Joe Klein's Annual Teddy Awards

Stephen Kroninger for TIME

It is not the critic who counts: not the man who points out how the strong man stumbles, or where the doer of deeds could have done them better. The credit belongs to the man who is actually in the arena, whose face is marred by dust and sweat and blood, who strives valiantly, who errs and comes up short again and again ... who spends himself in a worthy cause; who, at the best, knows, in the end, the triumph of high achievement, and who at the worst, if he fails, at least he fails while daring greatly.

Well, Barack Hussein Obama sure passed the Teddy Roosevelt test in the first year of his presidency. We don't know yet if the results will be triumph or failure, but he has dared greatly at a moment of multiple crises for the U.S. Even his critics must acknowledge that. He has not sidled up to the issues facing the country but has confronted them directly — pumping billions into an economy in free fall, putting 50,000 more troops in Afghanistan, pushing toward a universal system of health insurance, beginning the fight against climate change, reactivating government regulatory agencies, transforming America's image abroad from arrogant bellicosity to comity. And he has done it all in a dignified and thoughtful fashion. Bestowing a Teddy Award — this column's annual attempt to celebrate political courage — on President Obama is a no-brainer. May he stay bold even as election season approaches.

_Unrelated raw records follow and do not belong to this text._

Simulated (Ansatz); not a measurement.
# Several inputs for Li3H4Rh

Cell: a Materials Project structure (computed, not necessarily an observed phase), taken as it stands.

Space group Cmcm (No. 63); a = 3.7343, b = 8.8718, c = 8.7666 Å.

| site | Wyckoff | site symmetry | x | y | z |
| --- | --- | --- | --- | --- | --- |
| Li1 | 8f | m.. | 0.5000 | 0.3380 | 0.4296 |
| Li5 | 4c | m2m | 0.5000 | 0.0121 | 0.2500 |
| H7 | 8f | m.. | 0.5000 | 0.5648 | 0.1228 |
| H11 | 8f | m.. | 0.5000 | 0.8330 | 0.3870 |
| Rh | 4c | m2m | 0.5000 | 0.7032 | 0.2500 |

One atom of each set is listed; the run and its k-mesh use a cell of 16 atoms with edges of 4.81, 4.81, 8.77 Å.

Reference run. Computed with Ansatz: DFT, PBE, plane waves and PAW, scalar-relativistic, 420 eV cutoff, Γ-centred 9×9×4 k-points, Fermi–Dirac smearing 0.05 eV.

Vice President Joe Biden deserves one as well, for disagreement with the boss above and beyond the call of duty. Biden may have lost the Afghanistan argument, but he surely shaped it — for the better. I would also like to pause a moment to congratulate the Vice President on his gaffes. The political consultants' playbook may not have a place for a pol who admits there is a "30% chance we're going to get it wrong" on any issue, as Biden did on the President's economic plan, but the Vice President's arrant candor is a quality to be appreciated, not mocked. Teddy Awards are also hereby bestowed on Hillary Clinton and Robert Gates, who courageously joined this Administration despite being, respectively, a fierce political opponent of the President's and a Republican. Upon arrival, Clinton showed passionate intent to reform long-neglected foreign aid programs, a non-headline-grabbing crusade that is essential to the military's counterinsurgency strategy; Gates took on wasteful weapons systems with impish glee and thereby placed emphasis where it always should be — on the troops.

Across the aisle, in Teddy Roosevelt's Republican Party, courage — and comity — was hibernating. But Senator Lindsey Graham's intelligence and independence have won him Teddys in the past, and he was never more deserving than this year, when he faced down his home-state party on climate change and the need for civility in politics. He also showed creativity in his efforts to come up with a legal code for terrorist detainees, and personal courage by spending his annual three-week Air National Guard stint in Afghanistan, studying the prison at Bagram. Usually, journalists don't qualify for Teddy Awards, since they tend to be critics rather than denizens of the arena, but the conservative columnist David Frum — a Bush Administration speechwriter, who coined the phrase "axis of evil" — honored his intellectual principles by standing up against the radical excesses of his party's demagogues. Let's hope that other honorable conservatives rise to join Frum and Graham in rebuilding an intellectually supple and civil, and essential, Republican Party. (No health care reform Teddys will be issued until the final vote, although Senator Ron Wyden of Oregon certainly deserves one for his bipartisan efforts over the years, the most creative work on health reform that I've seen.)

In the world's toughest region, Ambassador Karl Eikenberry deserves a Teddy for the sheer courage he showed in going out among the Afghan people — and for standing against the prevailing tide, advising the President against sending more troops until the Afghan government cleaned up its act. General Stanley McChrystal deserves a Teddy as well, for seeing clearly the problems with the Afghan mission, reporting his misgivings honestly and then working with a new President to create a new campaign plan that, we must hope, will turn the tide.

In June, I met a gentle and courageous man who lost an election but won a nation — Mir-Hossein Mousavi. The Teddy goes not just to him, but to the legions of patriotic Iranians I met in the streets — and especially to those in prison now, like Mohammad Ali Abtahi, who was forced to "confess" to "crimes" he didn't commit in a ridiculous show trial. The Iranian people, unfailingly gracious to this foreigner, deserve a far better government than the one they have.

And finally, as always, a Teddy for the troops: spending time with them is the greatest privilege I've had as a journalist. May they all come home safely, their mission accomplished.